U.S. v. Contenti, 83-1746

Citation735 F.2d 628
Decision Date01 June 1984
Docket NumberNo. 83-1746,83-1746
Parties15 Fed. R. Evid. Serv. 1665 UNITED STATES of America, Appellee, v. Dino CONTENTI, Defendant, Appellant.
CourtUnited States Courts of Appeals. United States Court of Appeals (1st Circuit)

John F. Cicilline, Providence, R.I., for defendant, appellant.

William C. Bryson, Washington, D.C., with whom Lincoln C. Almond, U.S. Atty., and Edwin J. Gale, Sp. Atty., Dept. of Justice, Providence, R.I., were on brief, for appellee.

Before BOWNES and ALDRICH, Circuit Judges, and HUNTER, * Senior District Judge.

ELMO B. HUNTER, Senior District Judge.

Appellant Dino Contenti was indicted on December 9, 1982, by a grand jury convened in April, 1982, in a multi-count indictment charging six counts of mail fraud in violation of 18 U.S.C. 1341. The theory of the government's case at trial was that appellant, the owner of a financially failing wholesale food business, burned down the building in which his business was housed in order to collect the insurance proceeds. As a result of jury trial he was convicted of six counts of mail fraud and sentenced on the first three counts to concurrent terms of three years' imprisonment. On the remaining counts the district court suspended sentence in favor of a two year term of probation.
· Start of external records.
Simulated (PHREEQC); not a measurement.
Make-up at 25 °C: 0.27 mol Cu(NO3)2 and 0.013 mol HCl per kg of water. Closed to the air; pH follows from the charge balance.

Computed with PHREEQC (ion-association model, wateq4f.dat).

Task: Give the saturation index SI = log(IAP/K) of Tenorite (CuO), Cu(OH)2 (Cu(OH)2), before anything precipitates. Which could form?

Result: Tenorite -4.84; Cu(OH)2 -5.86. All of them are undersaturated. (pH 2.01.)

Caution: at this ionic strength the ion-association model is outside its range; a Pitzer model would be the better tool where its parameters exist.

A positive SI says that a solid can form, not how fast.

On this appeal appellant claims the district court erroneously denied his trial motion to dismiss the indictment because Rule 6(e) of the Federal Rules of Criminal Procedure had been violated by the prosecutor improperly disclosing matters presented to the earlier grand jury that had been convened in April, 1981, and whose term had expired in October, 1982. The investigation of appellant was begun by the April, 1981, grand jury which heard the testimony of a number of witnesses and presumably obtained other evidentiary material. However, that grand jury did not complete its investigation before its term ended, and "transferred" the investigation to the successor grand jury by having the prosecutor provide the product of the first grand jury to the successor grand jury without first having a court order authorizing him to do so.

At the time of the disclosure of the matters before the first grand jury to the successor grand jury Rule 6(e)(2) provided that "an attorney for the Government, or any person to whom disclosure is made under paragraph (3)(A)(ii) of this subdivision shall not disclose matters occurring before the grand jury, except as otherwise provided for in these rules...." Effective August 1, 1983, Rule 6(e) was amended to expressly permit a prosecutor to disclose matters occurring before a grand jury to another grand jury without a prior court order. Fed.R.Crim.P. 6(e)(3)(C)(iii); reprinted, 97 F.R.D. 248. It is noteworthy that the Advisory Committee on Criminal Rules in transmitting its proposal to amend Rule 6(e) to the Committee on Rules of Practice and Procedure stated, "Rule 6(e)(3)(C)(iv) which will be renumbered as (iii), providing for disclosure by an attorney for the government to another grand jury, has been adopted as being consistent with existing practice, although not heretofore covered by a specific rule." (Emphasis added.) 97 F.R.D. at 260. In its Advisory Committee Note, 97 F.R.D. at 269, it is reported, "New subdivision (e)(C)(iii) recognizes that it is permissible for the government to make disclosure of matters occurring before one grand jury to another federal grand jury. Even absent a specific provision to that effect, the courts have permitted such disclosure in some circumstances. See, e.g., United States v. Socony-Vacuum Oil Co., 310 U.S. 150, 60 S.Ct. 811, 84 L.Ed. 1129 (1940); United States v. Garcia, 420 F.2d 309 (2nd Cir.1970). In this kind of situation, 'secrecy of grand jury materials should be protected almost as well as by the safeguards at the second grand jury proceedings, including the oath of the jurors, as by judicial supervision of the disclosure of such materials.' United States v. Malatesta, 583 F.2d 748 (5th Cir.1978)."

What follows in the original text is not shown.